It was once used to help failing national champions through a series of flawed policies in the 1960s and 1970s that sought to arrest a decline in manufacturing influence.
“We’re not getting into the business of picking winners: it’s more about creating the right environment,” a government source who spoke on condition of anonymity said.
May’s office said the strategy would promote a range of industrial sectors with a focus on addressing long term productivity growth; encouraging innovation and focusing on the industries and technologies that give Britain a competitive advantage.
May surprised French utility EDF and China last week with a last-minute decision to review the building of Britain’s first nuclear plant in decades.

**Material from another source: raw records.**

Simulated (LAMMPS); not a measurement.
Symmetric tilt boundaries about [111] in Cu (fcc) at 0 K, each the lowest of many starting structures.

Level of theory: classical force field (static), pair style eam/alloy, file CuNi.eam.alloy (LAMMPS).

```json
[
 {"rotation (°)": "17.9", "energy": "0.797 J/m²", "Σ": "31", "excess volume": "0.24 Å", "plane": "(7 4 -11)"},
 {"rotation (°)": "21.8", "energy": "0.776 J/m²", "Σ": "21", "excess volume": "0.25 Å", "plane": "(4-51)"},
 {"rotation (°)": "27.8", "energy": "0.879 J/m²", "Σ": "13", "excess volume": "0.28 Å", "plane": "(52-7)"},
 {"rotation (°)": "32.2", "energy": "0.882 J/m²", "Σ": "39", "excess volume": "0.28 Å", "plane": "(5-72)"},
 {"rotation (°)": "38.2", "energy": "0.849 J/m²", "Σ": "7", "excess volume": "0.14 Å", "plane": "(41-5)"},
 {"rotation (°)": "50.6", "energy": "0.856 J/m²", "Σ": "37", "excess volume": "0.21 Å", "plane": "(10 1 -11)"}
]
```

The refocusing of Britain’s economic policy, for the last six years aimed at balancing the books and heavily reliant on foreign money to replace state infrastructure spending, also carries a potentially huge political prize.
With the opposition Labour Party, long seen as the champions of the working classes, locked in a vicious internal ideological struggle and losing sway in their traditional heartlands, May has an opportunity to won over those who saw voting ‘Leave’ in the EU referendum a ‘nothing to lose’ protest vote.
“The Brexit vote and euroscepticism was strongest in former manufacturing areas, where the industry has gone, the good jobs have gone and people feel disaffected,” said David Bailey Professor of Industry at Aston Business School. “If May’s going to do something about reconnecting, manufacturing has got to be part of the story.”